Sometimes it pays to recall some past mistakes so that we don’t make them again with the inevitable dire consequences that were realized after they were made.
And apparently we have come full circle as for the first time since the late 1980’s both the administration and the state legislature decided to exceed the general fund expenditure ceiling. This is the constitutionally mandated provision that state general fund expenditures grow no faster than the growth in the state’s economy. Added to the constitution in 1978, the logic behind the provision is that the size of state government should grow no faster than the economy that supports those expenditures to run state government.
If the growth in state government expenditures out paces the growth in the state’s economy, then one can expect more of the economy’s resources being required to shoulder the burden of government expenditures. As the percentage of the economy’s resources needed to support state government grows, it places a greater and greater drag on the economy and sooner or later the economy will begin to suffer.
This was the case in the late 1980’s and early 1990’s, when faced with a bulging general fund surplus of more than $600 million, the administration and lawmakers took every opportunity to exceed the spending ceiling. With so much money available, administrators and lawmakers found novel ways to spend those tax dollars, in some cases creating brand new programs or in other cases appropriating the funds knowing full well that they would not or could not be spent in the allowable time given. In the latter case, appropriating the money knowing that it would not be spent allowed lawmakers to create the illusion that there was no surplus in the general fund.
And why would lawmakers and administrators want to create the illusion that there was no surplus in the general fund? If there was no surplus, they would not get any heat from taxpayers to return those excess funds in the form of a reduction in taxes. When lawmakers ran out of ways to appropriate those excess funds because they continued to go over the spending ceiling, they resorted to the then novel idea of creating special funds into which they could tuck those excess general fund dollars. After all, they reasoned, it is so hard to raise taxes, why should we lower them?

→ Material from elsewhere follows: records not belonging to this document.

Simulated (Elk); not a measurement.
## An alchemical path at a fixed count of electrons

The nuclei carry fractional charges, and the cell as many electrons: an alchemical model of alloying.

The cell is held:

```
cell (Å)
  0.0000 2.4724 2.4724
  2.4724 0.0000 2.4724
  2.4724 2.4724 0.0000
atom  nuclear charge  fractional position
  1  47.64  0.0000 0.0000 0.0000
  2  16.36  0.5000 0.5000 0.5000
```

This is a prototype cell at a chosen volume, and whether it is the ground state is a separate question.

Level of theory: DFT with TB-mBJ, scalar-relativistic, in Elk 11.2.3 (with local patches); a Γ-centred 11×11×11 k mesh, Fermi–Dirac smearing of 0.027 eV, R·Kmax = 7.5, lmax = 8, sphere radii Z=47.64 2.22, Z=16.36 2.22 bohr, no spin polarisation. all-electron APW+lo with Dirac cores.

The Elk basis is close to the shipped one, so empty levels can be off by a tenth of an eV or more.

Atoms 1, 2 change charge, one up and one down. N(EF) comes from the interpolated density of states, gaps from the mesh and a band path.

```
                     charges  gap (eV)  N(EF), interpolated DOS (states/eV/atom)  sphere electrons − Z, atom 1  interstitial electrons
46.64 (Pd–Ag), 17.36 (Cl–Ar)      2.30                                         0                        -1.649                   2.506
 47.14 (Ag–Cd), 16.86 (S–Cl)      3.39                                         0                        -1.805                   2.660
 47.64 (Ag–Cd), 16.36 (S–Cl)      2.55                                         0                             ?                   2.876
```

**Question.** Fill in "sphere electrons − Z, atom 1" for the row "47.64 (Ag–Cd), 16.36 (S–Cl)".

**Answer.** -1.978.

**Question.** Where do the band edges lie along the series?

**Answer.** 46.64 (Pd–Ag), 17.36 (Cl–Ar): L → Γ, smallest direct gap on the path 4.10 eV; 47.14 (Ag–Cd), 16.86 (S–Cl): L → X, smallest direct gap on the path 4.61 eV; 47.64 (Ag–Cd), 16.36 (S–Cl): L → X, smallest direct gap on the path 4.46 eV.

However, in creating all these new special funds, lawmakers put themselves into another predicament. When the economy started to stumble and tax revenues began to lag, lawmakers had to scrounge for money to keep programs operating. Instead of reducing programs and services, they ended up raiding many of the special funds they had created with those surplus general funds. So instead of belt tightening, as one would expect in difficult times, they kept on spending, albeit with money they had hidden in special funds.
Some observers might view this as prudent, that is “saving excess dollars” in a piggy bank called special funds. But one has to ask to what degree did the hoarding of those tax dollars contribute to Hawaii’s sluggish economic performance during most of the 1990’s when the rest of the nation was enjoying an economic boom? In fact, by 1998 many of Hawaii’s leaders decided that the cure all to the state’s economic woes lay in an across-the-board reduction in the state’s income tax.
But even that reduction in taxes could not be accomplished overnight because state leaders just could not bring themselves to reduce state spending to the point where the tax cuts could have been adopted in the next year. No, it took four years to phase-in the income tax reduction.
Now, Hawaii’s robust economy has once again filled the state’s coffers to overflowing and this past session the administration recommended going $50 million over the state-spending ceiling. The legislature concurred and exceeded the ceiling by more than $111 million all of which went to school maintenance and repair. After all, who can argue against repairing and maintaining our school facilities?
However, that’s like saying someone sees a glass half-full while another sees the glass half empty. One has to ask whether or not other programs and services could have been reduced or eliminated so that the cost of repairing schools facilities could have been done without exceeding the state-spending ceiling. What is even more disturbing is that in addition to that $111 million for school maintenance, lawmakers funded new construction of state facilities with general fund cash. That means today’s taxpayers are paying for facilities that will be used by future generations. Taxpayers, as well as elected officials, should think twice about state government growing faster than the economy that pays the bills is growing.
Key to Controlling Future Obligations in Debt Limit
By Lowell L. Kalapa Another major change made by the 1978 Constitutional Convention that was...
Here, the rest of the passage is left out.